He bought a brand new white Ford pick up on May 20th and enjoyed for a few days; he put 700 miles on it. (Is anyone out there looking for a good deal on a brand new Ford pick up?) It’s ironic that we never know what will be our last words spoken to or the last time we will see a loved one. I selfishly never wanted a last time with my dad, he was always my rock, the one I could count on to be there for me with honest and steadfast support. He was one of a kind and we will all miss him forever. But then his health began to deteriorate rapidly. His
last ten days were increasingly horrible. We can rest assured that he is
no longer suffering. Our tears have been for ourselves. He touched many lives, though he never really recovered from Mom’s passing four years ago. The only thing I’ve written this summer was Dad’s obituary. If interested you can read it at www.rvburnsfuneralhome.com. (Dad’s name is Robert Leroy Himes.)

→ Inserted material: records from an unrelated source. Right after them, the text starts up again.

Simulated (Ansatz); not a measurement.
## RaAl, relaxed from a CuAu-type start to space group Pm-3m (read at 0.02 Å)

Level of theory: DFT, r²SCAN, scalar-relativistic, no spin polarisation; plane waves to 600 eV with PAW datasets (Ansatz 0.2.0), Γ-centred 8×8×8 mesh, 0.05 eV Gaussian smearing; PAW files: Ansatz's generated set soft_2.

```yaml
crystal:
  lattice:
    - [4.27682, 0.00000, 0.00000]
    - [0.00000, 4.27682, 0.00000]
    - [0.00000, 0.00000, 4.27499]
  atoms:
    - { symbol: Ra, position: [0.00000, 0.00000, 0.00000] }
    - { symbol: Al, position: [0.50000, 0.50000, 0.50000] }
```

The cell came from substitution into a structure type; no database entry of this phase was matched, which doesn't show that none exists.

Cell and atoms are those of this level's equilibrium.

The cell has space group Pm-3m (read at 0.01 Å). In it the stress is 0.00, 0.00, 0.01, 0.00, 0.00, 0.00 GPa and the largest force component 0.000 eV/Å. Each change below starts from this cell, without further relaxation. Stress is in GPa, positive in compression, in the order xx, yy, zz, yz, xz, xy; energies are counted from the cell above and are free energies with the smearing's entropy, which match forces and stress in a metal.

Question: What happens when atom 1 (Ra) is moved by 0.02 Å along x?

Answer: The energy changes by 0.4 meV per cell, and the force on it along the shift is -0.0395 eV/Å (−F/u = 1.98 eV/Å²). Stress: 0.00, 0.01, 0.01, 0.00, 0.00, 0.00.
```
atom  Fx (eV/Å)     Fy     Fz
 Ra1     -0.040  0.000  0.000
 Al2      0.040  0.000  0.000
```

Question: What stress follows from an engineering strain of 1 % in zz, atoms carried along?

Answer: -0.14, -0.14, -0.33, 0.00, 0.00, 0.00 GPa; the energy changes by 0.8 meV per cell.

My two sisters came for a weekend two weeks ago. It had been too long since we had spent real time together. The last few years most of our interactions have been focused on our parents. Though, to be honest, we spent a few hours planning the Memorial Service. I gave them both their birthday gifts since their birthdays are in July. They were appreciatively gracious, then looked at each other and nodded. They both requested I write their obituaries for next year, leaving a blank space for the date of death. To me that was the supreme compliment.
Also as a post note, since Dad passed on the day I was supposed to go to my Creative Writing residency week, I ended up driving through the night and arriving on the third day. One of the last things he said to me was “finish.” I met the requirements and received my Master’s Degree. It was with a sigh of relief. I received hard earned excellent grades and my only regret is that I didn’t do this years ago.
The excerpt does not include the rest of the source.